Many in our industry are watching in fascination as the United States inches towards a real-time payments solution. There are three recent developments: the Fed’s Faster payments task force has defined effectiveness criteria for a new payments system, NACHA has received the Fed’s approval for its same day ACH rule, and most interestingly, The Clearing House – the high value clearing network for the larger banks – has announced a letter of intent with Vocalink to develop a new real-time system.
Judging by the Chicago Payments Symposium hosted by the Chicago Fed last month, there is still nothing like consensus on the “right” outcome, and the US is still some years from new mainstream payments services that are “cloud ready”.
Time may be running out. The keynote at the symposium was delivered by Thomas Koulopoulos, a futurist (my description) who thinks and writes about “the cloud”. His particular focus is what might be called hyperconnectivity – the observable phenomenon that automated person to person and device to device connections are growing at a geometric rate. It is now relatively easy for us to imagine a world where every person in our society – or at least each person who wants to – is real-time connected to every other person in multiple complex ways through social media and other elements of the cloud. Many analyses of digital disruption explore the implications of this.
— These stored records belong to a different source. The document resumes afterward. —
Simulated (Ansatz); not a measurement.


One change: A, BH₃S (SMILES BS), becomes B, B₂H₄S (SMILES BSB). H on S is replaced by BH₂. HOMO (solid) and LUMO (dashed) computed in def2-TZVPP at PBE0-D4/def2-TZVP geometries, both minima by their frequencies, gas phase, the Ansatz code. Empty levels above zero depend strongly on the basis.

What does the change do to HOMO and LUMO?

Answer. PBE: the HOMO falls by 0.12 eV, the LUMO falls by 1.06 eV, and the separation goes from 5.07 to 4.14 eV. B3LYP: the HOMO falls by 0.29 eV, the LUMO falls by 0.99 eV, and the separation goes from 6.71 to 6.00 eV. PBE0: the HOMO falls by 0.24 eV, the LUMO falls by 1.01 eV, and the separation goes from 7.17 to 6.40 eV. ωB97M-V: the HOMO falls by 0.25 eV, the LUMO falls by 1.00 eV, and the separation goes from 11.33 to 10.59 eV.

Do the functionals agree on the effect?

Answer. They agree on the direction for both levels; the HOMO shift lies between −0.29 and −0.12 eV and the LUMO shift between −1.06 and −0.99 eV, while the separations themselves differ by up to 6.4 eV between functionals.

But what Koulopoulos is really interested in is hyperconnectivity amongst devices. His 2012 book, “Cloud Surfing” projects that the number of machine-to-machine connections will grow from 100 million in 2011 to 50 billion by 2020. So: it’s not just that your phone talks to the payment terminal when you are in a shop, but your fridge will talk to the deli (when it needs restocking), your car will talk to the tyre shop (when its time to rotate the tyres), and even (somewhat alarmingly) your health monitor will be able to check each piece of fruit you buy (actually, its certification chip), to ensure the fruit is organic, pesticide free and was picked within the last two days – or whatever. The challenge to the payments community is obvious: can we keep up?
If mainstream payment services can’t keep up, that will obviously add cost, risk and delay to the evolution of the cloud economy. But I think more importantly than that, there is a risk of a plethora of alternative solutions developing along the lines of cryptocurrencies like Bitcoin. Each one in isolation may be a sensible response to the problem, but if they don’t have scale the sheer proliferation adds cost and risk. This is not a new problem – before the establishment of the Federal Reserve System in 1913, the US “enjoyed” multiple competing currencies, both privately and publicly issued. There were discount rates to convert from one currency to the other, and the risk of loss from a bank (ie issuer) failure was ever-present. Rectifying this state of affairs has been a driver of modern fractional reserve banking in many countries, going back centuries.
Of course, the existence of hyperconnectivity and high levels of automation may mean that its relatively easy and cheap to deal in multiple cryptocurrencies. But it still feels like the extra complexity creates new risks to manage, and potentially less regulatory protection than now exists in developed economies.
So in a way, it’s back to the future. But this time, it’s digital.